West Precinct constraints prohibit community development

Former Mayor Bill Purcell was not perfect. He made mistakes. Among those I would not include ignoring community-based growth. In fact, Mayor Purcell pitched the dramatic increase of associations as a feather in his cap. He backed it up with a robust Mayor's Office of Neighborhoods.

No so for our current Mayor.

The community-relations angle of the installation of the new Metro Police West Nashville precinct has been botched from beginning to end. The Dean administration was widely criticized for overpaying auto dealer Bob Frensley, friend of CM and Mayor's Office alike, for the property. Community leaders warned that the property was flood risk at a meeting where they were roundly dismissed by Dean's right-hand man, Rich Riebeling. Lo, and behold, a 1,000 year flood sent a clear message to everyone but Karl Dean, who remained unbent on the precinct placement.

The latest botch: the community affairs facilities of the new West Police Precinct can barely accommodate the West Nashville community groups registered at Metro. In their first outreach correspondence to West Nashville, Metro Police sound more like sheep herders than community affairs officers:

From: Chick, Twana D. (MNPD) [mailto:twana.chick@nashville.gov]
Sent: Wednesday, December 21, 2011 4:57 PM
To: Undisclosed recipients:
Subject: meeting with leadership teams at New West Precinct

Good afternoon:
I would like to schedule a meet-n-greet type of gathering here at the new West Precinct Community Room with the leadership teams of the various groups. I need to gauge how much participation there would be to see if we should have one meeting or two. There are 104 registered community groups. We only have 134 chairs in our new community room.

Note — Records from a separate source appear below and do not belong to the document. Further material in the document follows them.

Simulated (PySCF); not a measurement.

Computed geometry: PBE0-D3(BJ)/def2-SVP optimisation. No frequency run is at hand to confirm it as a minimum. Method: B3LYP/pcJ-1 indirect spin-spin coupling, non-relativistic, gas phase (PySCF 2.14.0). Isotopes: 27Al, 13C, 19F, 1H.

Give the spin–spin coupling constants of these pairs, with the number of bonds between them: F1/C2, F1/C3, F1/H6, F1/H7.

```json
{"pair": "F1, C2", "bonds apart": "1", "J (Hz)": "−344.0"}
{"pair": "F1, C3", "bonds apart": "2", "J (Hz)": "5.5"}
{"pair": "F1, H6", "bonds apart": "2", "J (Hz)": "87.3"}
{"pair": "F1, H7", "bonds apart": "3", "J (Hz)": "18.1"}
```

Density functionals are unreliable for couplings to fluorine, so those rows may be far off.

My first proposed date is February 7th from 5:00p.m.-7:30p.m.

Could ONE PERSON from each group please carefully respond by changing the subject line to: Feb 7, YES, 2 (if you wanted to bring a contingent of two from your group), Feb 7, YES, 4 (if you wanted to bring four people) and so forth. If your group leadership could not do Feb 7, then the subject line should be: Feb 7, NO. The term “group leadership” is intentionally broad and left up to your discretion.

All I am going to initially do is count persons and gauge interest. Sign in the email body with your group name only so I can tell which groups have responded. Don’t put anything more in the email body because I’m simply moving them to a folder for counting purposes.

If you are a business, I want to do businesses together at a later time.

I will tally responses until January 1. Don’t worry that you’ll get left out – I’m just doing this to gauge interest because I have no idea what to expect. I hope I’m not flooding your inboxes. One of the issues I hope to work on is getting email addresses organized so you don’t receive too much from me. Thank you for your patience.

Here is a sample:


Have a wonderful day!

Sgt. Twana Chick
West Precinct Community Affairs Coordinator


Given the stated capacity of the community, the precinct space seems inadequate to the task of accommodating local groups on occasions where they might need to meet together with the police. There is no room for growth of more community groups in West Nashville at the police precinct. While the blueprints for the new precinct may have included elements to stem any future tides from a flooded Richland Creek, they did not include provisions to spur a rising tide of community organizations.

Maybe that is because Karl Dean, unlike Bill Purcell, appears to take no pride in stimulating the growth of community-based organizations.


HT: Mike Peden

1 comment:

  1. Not a single group comes close to filling even half the chairs. It's the idea of getting people together from every group that's the issue. I bet no meeting room in Nashville is big enough for that. I think you found a story where there was none.